Two things I learned from this search. First, Henley had a wonderful feeling for “the links” without playing them. (Given his physical trials it is unlikely that he ever played golf.) And second, he left us a most inspiring poem with phrases that you have often heard.

                 INVICTUS

Out of the night that covers me,
Black as the Pit from pole to pole,
I thank whatever gods may be
For my unconquerable soul.

In the fell clutch of circumstance
I have not winced nor cried aloud.
Under the bludgeonings of chance
My head is bloody, but unbowed.

Beyond this place of wrath and tears
Looms but the Horror of the shade,
And yet the menace of the years
Finds, and shall find, me unafraid.

It matters not how strait the gate,
How charged with punishments the scroll.
I am the master of my fate:
I am the captain of my soul.

This poem was originally published without a title. A publisher later added it. You can go to this second Wikipedia entry to learn more about the poem and some of its more public influences.

Note: Searching through Henley’s poetry I found the golf related verse above comes from a poem called “Ballade of Aspiration.” Here is the first two stanza which precede the verse which is the first half of the third stanza. Click here for the complete text.
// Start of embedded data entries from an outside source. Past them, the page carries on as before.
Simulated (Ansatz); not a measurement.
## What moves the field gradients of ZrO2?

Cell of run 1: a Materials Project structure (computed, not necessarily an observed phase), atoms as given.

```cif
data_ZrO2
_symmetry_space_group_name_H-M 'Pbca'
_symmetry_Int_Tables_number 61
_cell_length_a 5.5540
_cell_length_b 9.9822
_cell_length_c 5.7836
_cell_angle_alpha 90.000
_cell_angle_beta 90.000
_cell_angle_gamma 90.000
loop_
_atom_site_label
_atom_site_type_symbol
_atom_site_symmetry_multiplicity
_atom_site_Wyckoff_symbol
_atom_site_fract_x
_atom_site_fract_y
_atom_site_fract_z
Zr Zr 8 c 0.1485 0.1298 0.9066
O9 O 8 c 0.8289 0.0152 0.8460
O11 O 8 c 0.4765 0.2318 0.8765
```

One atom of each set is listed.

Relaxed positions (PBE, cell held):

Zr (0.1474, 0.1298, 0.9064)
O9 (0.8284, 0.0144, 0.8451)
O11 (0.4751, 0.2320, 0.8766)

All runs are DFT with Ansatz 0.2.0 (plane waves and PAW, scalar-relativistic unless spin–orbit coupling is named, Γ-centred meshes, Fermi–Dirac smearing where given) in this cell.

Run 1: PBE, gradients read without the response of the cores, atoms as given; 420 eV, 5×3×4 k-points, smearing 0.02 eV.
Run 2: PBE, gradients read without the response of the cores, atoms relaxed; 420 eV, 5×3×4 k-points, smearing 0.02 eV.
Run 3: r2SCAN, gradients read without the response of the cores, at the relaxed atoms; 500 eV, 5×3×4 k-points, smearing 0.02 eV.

 O to be somewhere by the sea,
Far from the city’s dust and shine,
From Mammon’s priests and from Mammon’s shrine,
From the stony street, and the grim decree
That over an inkstand crooks my spine,
From the books that are and the books to be
And the need that makes of the sacred Nine,
A school of harridans ! – sweetheart mine,
O to be somewhere by the sea !

Under a desk I bend my knee,
Whether the morn be foul or fine.
I envy the tramp, in a ditch supine,
Or footing it over the sunlit lea.
But I struggle and write and make no sign,
For a laboring ox must earn his fee,
And even a journalist has to dine;
But O for a breath of the eglantine!
O to be somewhere by the sea.

So even this non-golfing journalist/poet saw the attractiveness of the links “by the sea.”